Monday, March 4, 2019

Messing Up and God's Power



I hate making mistakes.  And like most people, I have made some “doozies” in my time.  From little ones such as adding too much salt to a cookie recipe to bigger (more costly) ones such as forgetting a music lesson or missing an insurance payment, I just hate making mistakes.  I hate letting people down.  Mistakes humble me.  Mistakes are a constant reminder of how imperfect I am.  

I remember one time playing a rather famous flute solo at the wrong measure in a professional symphony orchestra.  Yeah, that stunk.  Can you imagine the horror of realizing your conductor is trying to flag you down to hopefully get you to fix your mistake mid-flow?  Yikes!  And another time in college when just minutes before entering the stage for a performance, I realized I had forgotten my orchestra music in my dorm room, which required me to run back (up hill) to said dorm in a pair of heels (ugh!) only to end up missing the first movement of that orchestra piece I had just gone to retrieve.  Imagine the surprise of my director as I slunk back onto the stage in between movements.  That was definitely not a highlight of my collegiate music career.

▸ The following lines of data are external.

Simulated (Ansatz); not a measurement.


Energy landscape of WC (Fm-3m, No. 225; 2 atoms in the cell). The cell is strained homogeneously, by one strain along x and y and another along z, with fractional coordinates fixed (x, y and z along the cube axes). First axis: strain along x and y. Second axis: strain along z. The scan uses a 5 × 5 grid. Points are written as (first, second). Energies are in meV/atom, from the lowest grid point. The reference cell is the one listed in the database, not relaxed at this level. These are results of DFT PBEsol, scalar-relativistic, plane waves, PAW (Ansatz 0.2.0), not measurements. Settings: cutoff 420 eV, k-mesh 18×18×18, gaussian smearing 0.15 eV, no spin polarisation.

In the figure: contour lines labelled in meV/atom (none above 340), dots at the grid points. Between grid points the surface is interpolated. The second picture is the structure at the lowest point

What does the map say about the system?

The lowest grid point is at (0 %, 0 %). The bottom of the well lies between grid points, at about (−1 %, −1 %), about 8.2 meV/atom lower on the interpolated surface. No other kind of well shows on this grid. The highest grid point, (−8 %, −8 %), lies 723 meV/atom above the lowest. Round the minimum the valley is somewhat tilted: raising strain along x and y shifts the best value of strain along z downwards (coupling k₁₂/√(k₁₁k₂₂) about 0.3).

So, recently I made big mistake, bigger than burning a random tray of cookies: I arrived at the wrong time for a worship gig.   Because I had not shown (and was leading worship for the close of the conference), the organizer decided to end the conference early.  Ugh.  I was walking in when everyone was packing up to leave.  Soooo mortifying.

This mistake really messed with me and I just could not shake it.  I felt so stupid.  Our family was hosting some friends for dinner that evening, so I didn’t really have time to process how I felt with the Lord.  I just drove home and started prepping for the dinner.   After dinner was done and our friends had gone, I dove into some soul-numbing Netflix and went to bed.  When I awoke the next morning, I still felt that gnawing humiliation and so I binged on more Netflix.  Finally, I was tired of feeling like junk and decided it was time to speak with the Lord about it.

I lay on my bed and cried out for His help.  “Why am I still feeling so bad, Abba?  Why can’t I shake this?  Ahhh!  Help me!”

I heard Him speak this verse to my spirit, “My power is made perfect in your weakness.”

It was like light exploded in my spirit.  God created us knowing we would screw up.  Before Adam and Eve had ever sinned, from the foundation of the world (Rev. 13:8), the Lamb had already been slain.  He planned for redemption before Eve ever took her first bite of the forbidden fruit.  Jesus' atoning death on the cross wasn't the Father's last minute pinch hitting after a bad day in the garden.  He knew Adam and Eve would sin and He already had a plan in place! Come on!

Although my mistake of arriving at the wrong time for a worship gig was not a sin, just a mistake, this scripture promises me that He still chooses to perfect His power in my weakness….from the big to the small.  He knows I'm going to mess up and each time, His power is ready to be perfected.  He pours His power into those moments and somehow, with His beautiful grace, makes all things new.

Hearing this truth washed my soul of its humiliation.  And I lay there on my bed, no longer agonizing about my failure and people’s possible frustration with me, but resting in His love.  Just like that.  It evaporated.  From humiliation to acceptance.  From shame to love.  

Now there are times when it takes me much longer to journey through the mess in my soul. For whatever reason, the process just takes a little longer.  Whether the journey is short or long, His love is what pulls me through into wholeness.  Truly, His grace is sufficient.